Stevens murder trial set for Monday
VIDALIA — The taped statement of a murder suspect can be used at his trial next week, the Seventh Judicial District Court ruled Wednesday.
Michael Kelly Stevens, the suspect in the October 2009 murder of Vidalian Mike Welch, is set for trial Monday, and the court had a trial of motions Wednesday to discuss what evidence could be presented at trial.
Of particular contention was a video statement Stevens made to investigators the day after he was arrested in Harris County, Texas. His attorney, Madaline Gibbs, alleged Stevens was intoxicated at the time he gave the statement.
She also said the statement would be prejudicial against the defendant because in it he alludes to both past criminal history and crimes he allegedly committed following the murder.
“There is no reason (to include the video) except to convict the defendant as a bad person in the minds of the jury,” Gibbs said.
District Attorney Brad Burget said the defendant had been incarcerated for 13 hours before the video statement was taken, and pointed out that during the video statement — toward the end — he emphatically stated he was not intoxicated when an investigator asked him if he was.
No evidence was produced to prove the defendant was intoxicated, Burget said.
CPSO Investigator David Hedrick, one of the interviewers in the video — the other was Vidalia Police Investigator Randy Stockman — testified he did not believe Stevens was intoxicated at the time of the interview.
“He was very coherent, his words were steady,” Hedrick said. “He had no odors emanating from him to lead me to believe he was intoxicated.”
“I would never have taken a statement if I thought he was intoxicated.”
No drug tests or field sobriety tests were conducted before the interview, Hedrick said.

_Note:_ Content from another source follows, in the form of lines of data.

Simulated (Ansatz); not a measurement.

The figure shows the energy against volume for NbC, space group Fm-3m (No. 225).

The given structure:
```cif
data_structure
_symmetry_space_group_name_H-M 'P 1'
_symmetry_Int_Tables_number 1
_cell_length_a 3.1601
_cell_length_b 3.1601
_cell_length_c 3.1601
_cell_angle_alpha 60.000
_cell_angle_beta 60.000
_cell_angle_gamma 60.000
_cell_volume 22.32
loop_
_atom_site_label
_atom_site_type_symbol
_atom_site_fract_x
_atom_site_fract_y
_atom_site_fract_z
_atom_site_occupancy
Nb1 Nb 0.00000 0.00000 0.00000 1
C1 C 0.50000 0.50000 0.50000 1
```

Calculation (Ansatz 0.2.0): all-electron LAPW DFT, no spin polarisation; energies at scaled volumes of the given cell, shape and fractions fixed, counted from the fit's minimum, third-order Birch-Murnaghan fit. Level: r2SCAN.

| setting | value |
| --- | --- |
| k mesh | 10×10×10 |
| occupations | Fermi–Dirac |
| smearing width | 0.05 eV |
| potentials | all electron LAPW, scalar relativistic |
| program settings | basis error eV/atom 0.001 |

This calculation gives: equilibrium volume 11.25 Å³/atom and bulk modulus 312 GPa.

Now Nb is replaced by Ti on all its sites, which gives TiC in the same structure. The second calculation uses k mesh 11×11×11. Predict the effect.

During the video, the defendant was read his Miranda rights and waived his right to have an attorney present.
After hearing arguments and viewing the video, Judge Leo Boothe said it was the court’s evaluation that there was no indication of intoxication.
Likewise, Boothe said any allusions Stevens may have made to past criminal conduct were volunteered freely and — because of their vague nature and because the interviewers did not pursue them further — did not unduly prejudice the video statement.
Gibbs also objected to a number of photos Burget said the state would enter into evidence at trial.
The graphic nature of the photos could be overly prejudicial, Gibbs said.
Burget argued that the photos were necessary to show different angles of the crime scene and the fatal wounds, and said he had actually culled a number of repetitive, graphic photos from the evidence.
Boothe ruled he would allow the photos Burget had indicated he was planning to use for trial.
The judge likewise denied a motion filed by the defense asking for a delay of the trial on the grounds they had just received a copy of Welch’s autopsy Wednesday.
Welch was found dead in his Myrtle Street home Oct. 4, 2009. His throat had been cut.
Stevens, who was living at Welch’s home at the time, was later arrested in Harris County, Texas, when deputies there found him in Welch’s pickup truck in a park after hours.
Stevens reportedly tried to escape the Harris County deputies by jumping into the nearby Houston Ship Channel.
He has been detained on a $2 million bond.